Monkey See, Monkey Don’t
You’re walking down the street. As you jaywalk across a busy intersection, a car comes to a screeching halt honking its horn! In disgust, you subconsciously flip them the bird and run towards the driver side of the vehicle. You violently open the door and literally pull the angry, frightened driver out of the car and burn off! You change the station to your favorite tunes not knowing you just ran the light. You continue to cruise in this stolen vehicle with no thought of being caught.
A s the drive begins to bore you, you decide to treat the pedestrians like speed bumps. Smashing people like bugs, you speed through town like a madman! Now on foot, after deserting the damaged murder weapon, you shoot innocent bystanders with your semiautomatic machine gun. Shooting everyone from the elderly to hookers, you become a fugitive from the law. You run and run, stealing car after car, killing person after person trying to get away from the boys in blue. But unfortunately you finally get caught and have to start the level over again! (Grand Theft Auto 3.)
But you’ve had enough of that wild goose chase, so you transform into 24-year-old, James Patterson. As a Lieutenant in the Air Transport Corps, you are able to go back into time, the date June 5, 1944 where you were suppose to deliver a regiment of U.S. Airborne paratroopers to their drop zones behind the beaches of Normandy, France. But after being fired at by German fighters causing a hole in your tail and one burning engine, you must crash land your plane into an open field where you and four of your crew survive. Later a small French resistance group known as the Marquis picks you up and they alert you about the long awaited, large-scale invasion against the German war machine. Eager for revenge, you volunteer to help in anyway possible. As you sit cramped in a Higgins Boat, you realize you’re headed back to France …the hard way. (Metal of Honor: Frontline.)
Because of the enhancement of videogame technology, being something outrageous can be an everyday habit for your children and their friends. Naturally, we as a society frown upon such extracurricular activities, but really we contradict ourselves. We say it’s not ok to play such videogames but it’s alright to go outside and play Cops’N’Robbers. It’s a big deal for a kid to watch blood and guts at the theater but fine and dandy for them to watch the Road Runner and Wild A. Coyote. Entertainment is entertainment, nothing else. Parents across the globe find anything to blame for their children’s bad behavior beside themselves.
Children are being exposed to so much that their minds are advanced compared to those of the past, but the media doesn’t raise a child unless you let it. According to an article on technews.com, the games Doom and Quake helped train the Columbine gunmen Dylan Klebold and Eric Harris to kill. I personally have played Doom, and nothing in the game has the killing or shooting of teachers and fellow students! The whole issue of media influencing violence starts with the home. Parents can try to find the truth all they want, but if they don’t start looking in the mirror then they’ll never find the truth.
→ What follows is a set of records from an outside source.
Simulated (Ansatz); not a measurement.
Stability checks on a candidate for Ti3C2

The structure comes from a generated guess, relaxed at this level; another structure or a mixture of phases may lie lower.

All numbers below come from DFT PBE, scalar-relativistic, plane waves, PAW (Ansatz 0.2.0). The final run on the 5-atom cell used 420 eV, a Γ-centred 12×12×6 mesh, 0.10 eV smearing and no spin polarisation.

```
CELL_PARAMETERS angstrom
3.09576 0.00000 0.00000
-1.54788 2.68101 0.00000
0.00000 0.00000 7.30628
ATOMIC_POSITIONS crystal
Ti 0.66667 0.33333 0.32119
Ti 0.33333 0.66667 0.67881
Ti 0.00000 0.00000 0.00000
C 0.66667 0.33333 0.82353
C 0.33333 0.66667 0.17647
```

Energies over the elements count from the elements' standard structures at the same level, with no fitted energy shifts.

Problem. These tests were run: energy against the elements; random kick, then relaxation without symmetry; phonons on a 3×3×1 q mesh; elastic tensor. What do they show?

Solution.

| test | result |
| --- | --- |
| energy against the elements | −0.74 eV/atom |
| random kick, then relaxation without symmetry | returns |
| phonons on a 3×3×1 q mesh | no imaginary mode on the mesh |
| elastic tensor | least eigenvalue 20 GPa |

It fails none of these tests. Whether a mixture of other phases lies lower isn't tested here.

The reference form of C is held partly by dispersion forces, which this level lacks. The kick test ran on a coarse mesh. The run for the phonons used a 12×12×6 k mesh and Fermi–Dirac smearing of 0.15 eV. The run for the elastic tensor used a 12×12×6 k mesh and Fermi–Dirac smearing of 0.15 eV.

Common sense plays a big role in any media situation. It’s understandable for a four-year-old boy to misconstrue the messages sent in a videogame or some other form of medium, because their mind hasn’t developed that level of maturity yet. But for a teenager to misinterpret the difference between fantasy and reality is absurd! That brings up the question, “Who raised you?” And for the media that is reality like the news, shows that there are consequences. You blame the manufacturers for selling a product people are willing to buy? If that’s the case, then cigarettes should be extinct.
There are ratings on games just like movies at the theater, so parents aren’t being deceived when they buy the games. They are just lazier than the parents of the past. My parents were always in my “business.” They bought my games and managed what I could and couldn’t watch. Nowadays, children have way too much privacy and parents have less power. Parents walk on eggshells when facing a possible issue with their kids. It’s time to win back our control. Children and parents are almost as though they’re complete strangers living in the same house. In most cases, there’s only one parent in the home, so that means twice the work load on that one parent. That leads to less time at home and less time with the children. Or grandma is mom. And we all know that grandma spoils her grandbabies! So there are factors way more complicated than a simple videogame, song, or television show even though they’re often overlooked.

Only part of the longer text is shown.